Hi, I am storing duplicate fields in my document (solution to an interesting use case). Using, _dynamic=false
, I am only indexing the one set of fields, not the duplicate ones. This helps keep my index small, but our _source is storing the duplicate data. My question is, what is the storage cost of this approach? If I'm concerned about disk usage, am I saving a ton by not indexing the duplicate fields? Is storing the duplicate fields a problem in any way? (Aside from the questionable use itself)?
What I originally wanted to do was, set the index field name to be the duplicate field name, but keep the original field name in the _source
. For example, in the example below, Text_1, Num_1, and TextLong_1 in the index store _source.name, age, and description, respectively. But the field names are different between index and _source. The only way to do this, it seems, is with field alias, which we've investigated, and it does not git with what we're trying to do.
Example
Index:
{
"settings" : {
"number_of_shards" : 1
},
"mappings" : {
"dynamic": false,
"properties" : {
"Text_1" : { "type" : "text" },
"TextLong_1" : { "type" : "text" },
"Num_1" : { "type" : "integer" }
}
}
}
Index Document in Elastic Search
{
"DocType": "Doc1",
"name" : "my name goes here",
"Text_1" : "my name goes here",
"age": 21,
"Num_1": 21,
"description": "Doc 1 description, age is 21"

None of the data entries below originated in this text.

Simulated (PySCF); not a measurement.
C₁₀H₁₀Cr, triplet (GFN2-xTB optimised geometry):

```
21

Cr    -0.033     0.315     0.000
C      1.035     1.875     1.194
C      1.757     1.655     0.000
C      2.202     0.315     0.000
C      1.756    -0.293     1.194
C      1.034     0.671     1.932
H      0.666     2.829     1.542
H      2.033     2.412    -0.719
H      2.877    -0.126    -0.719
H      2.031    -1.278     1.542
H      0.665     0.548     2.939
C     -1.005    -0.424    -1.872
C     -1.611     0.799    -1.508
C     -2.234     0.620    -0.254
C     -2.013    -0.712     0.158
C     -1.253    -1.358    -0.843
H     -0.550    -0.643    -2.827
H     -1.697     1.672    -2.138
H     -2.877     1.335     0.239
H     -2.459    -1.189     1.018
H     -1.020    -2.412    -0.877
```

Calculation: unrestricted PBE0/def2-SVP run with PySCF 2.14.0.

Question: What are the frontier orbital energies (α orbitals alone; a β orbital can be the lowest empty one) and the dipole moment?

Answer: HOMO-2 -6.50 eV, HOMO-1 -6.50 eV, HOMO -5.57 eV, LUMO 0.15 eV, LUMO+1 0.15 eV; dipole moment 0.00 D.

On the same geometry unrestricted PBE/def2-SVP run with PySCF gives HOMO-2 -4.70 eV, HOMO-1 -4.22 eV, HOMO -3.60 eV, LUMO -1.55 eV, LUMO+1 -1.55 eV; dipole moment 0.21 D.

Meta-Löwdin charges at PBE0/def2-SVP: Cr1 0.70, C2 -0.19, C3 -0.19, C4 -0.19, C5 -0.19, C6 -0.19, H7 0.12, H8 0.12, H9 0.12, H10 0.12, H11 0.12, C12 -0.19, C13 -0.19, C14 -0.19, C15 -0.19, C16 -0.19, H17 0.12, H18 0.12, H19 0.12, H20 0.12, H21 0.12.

"TextLong_1": "Doc 1 description, age is 21"
}
Retrieve Document from Index
{
"_index":"fieldtestdynamic",
"_type":"_doc",
"_id":"1",
"_version":1,
"_seq_no":0,
"_primary_term":2,
"found":true,
"_source":{
"Text_1":"my name goes here", **# Indexed**
"TextLong_1":"Doc 1 description, age is 21", **# Indexed**
"Num_1":21, **# Indexed**
"DocType":"Doc1", **# Indexed**
"name":"my name goes here",
"description":"Doc 1 description, age is 21",
"age":21
}
}